I have a large library of bridge books - many classics - but realized recently how little I had read about (the perilous) opening lead. Scouting around I found almost no advanced subject matter - simply general guidelines and standard leads - astonishing given that the importance of the lead is acknowledged by all writers.
This book provides a scientific approach to studying the effect of different opening leads in the context of the auction. Thousands of hands are dealt and analysed and the best opening lead is determined by match points / imps won. The results are astonishing.
The authors relate how one of them likes to lead from KJ**.I have been known to like this lead myself reasoning partner (for want of a better name) must ... surely must ... have something to make the lead safe. Not a bit of it - the lead is shown to be a disaster in very many instances - never reaching the top of the leader board. Certainly for me it is a lead I will rarely make again... neither I suspect, will one of the authors.
The book abounds with many other surprises ... shocks, but I don't want to spoil the discovery.
There is of course the danger that too much information can become confusing and ends up fogging judgement. This is not the case here. The messages and layout are clear and simple and I scored well in the test quizzes at the end of each chapter. But I will need to return to the book to fully digest all the information.
I ordered its sister book on no trump leads this morning (my wife was out) despite initially feeling it would be a waste of money. After all what could possibly be wrong with my leads against no trump contracts?
I am confident that David Bird and Taf Anthias will soon let me know!
The whole point of this book is to depersonalise the advice on bridge leads. For example, is it a good idea to lead from a side suit of KJxx against a suit contract where the bidding has gone say 1S -- 3S -- 4S, or is a passive lead better?

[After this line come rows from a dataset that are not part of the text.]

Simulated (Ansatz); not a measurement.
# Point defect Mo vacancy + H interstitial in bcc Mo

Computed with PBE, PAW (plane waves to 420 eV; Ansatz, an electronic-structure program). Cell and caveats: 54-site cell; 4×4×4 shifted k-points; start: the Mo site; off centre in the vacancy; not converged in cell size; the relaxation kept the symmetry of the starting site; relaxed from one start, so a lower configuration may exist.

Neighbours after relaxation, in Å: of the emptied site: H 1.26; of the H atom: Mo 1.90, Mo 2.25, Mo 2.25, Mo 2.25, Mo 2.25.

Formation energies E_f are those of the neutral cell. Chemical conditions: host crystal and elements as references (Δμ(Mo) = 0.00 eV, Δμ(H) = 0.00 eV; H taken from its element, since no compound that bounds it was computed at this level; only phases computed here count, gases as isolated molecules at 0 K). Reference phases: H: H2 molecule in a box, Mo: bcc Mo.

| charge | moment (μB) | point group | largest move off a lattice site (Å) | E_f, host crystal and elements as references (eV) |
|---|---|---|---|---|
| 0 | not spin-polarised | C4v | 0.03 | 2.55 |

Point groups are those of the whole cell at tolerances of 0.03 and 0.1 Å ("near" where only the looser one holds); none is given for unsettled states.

Opinions will always vary, even amongst experts. The approach here is to use computers and sampling to find out the percentage success rates. This is to my mind exactly the right way to answer many bridge debates, such as best leads. Just saying "never lead this" or "always lead that", complete with a hand demonstrating just how well or badly such a lead worked out on a single hand proves very little.
This is clearly a book aimed at the improver/expert end of the market, and almost certainly not for beginners.
The only thing I can say against the book (and it is not a criticism, just a fact) is that the recommendations are on the whole fairly unsurprising to experienced bridge players (eg lead a singleton if you have one). But even here, this book scores in answering the related but much less obvious question: which is better if you are spoilt for choice, a singleton lead or a lead from AKx?
On that basis, if you are only going to buy one book, I'd recommend going for the "sister" publication Winning NoTrump Leads by the same authors, where much of the advice was genuinely surprising (to me at least).
But if you like that one, you'll be sure to want this one too.
Gave me a lot to think about. I have been playing bridge for many years now and tried to make up my mind about the best lead in all sorts of situations. Computerized research now helps to find the theoretically best lead. Here we look a particular hand - then try 5000 different deals for the other three hands with restrictions according to the biddings. Marwellous work! Of course you have to realize that the "theoretically worst" lead may actually work better than the other leads. Recommended to every bridgeplayer, intermediate or better.
Both their books on leads are an absolute must for any level. The books are quite dry, because they don't contain brilliant deduction, only raw percentages. There is, however, no other way to tackle the issue of leading with little to no information. 60-70 years old books on any other aspect of the game can still be relevant today, but only now the technology allows for rapid simulation in order to distill the proper numbers for finding the best lead.
Interesting book. Have not read much of it yet. Feel from what I have read it is mainly for intermediate and advanced player and would benefit someone interested in statistics. It completely makes you rethink the way you would lead against a contract. Looking forward to reading more.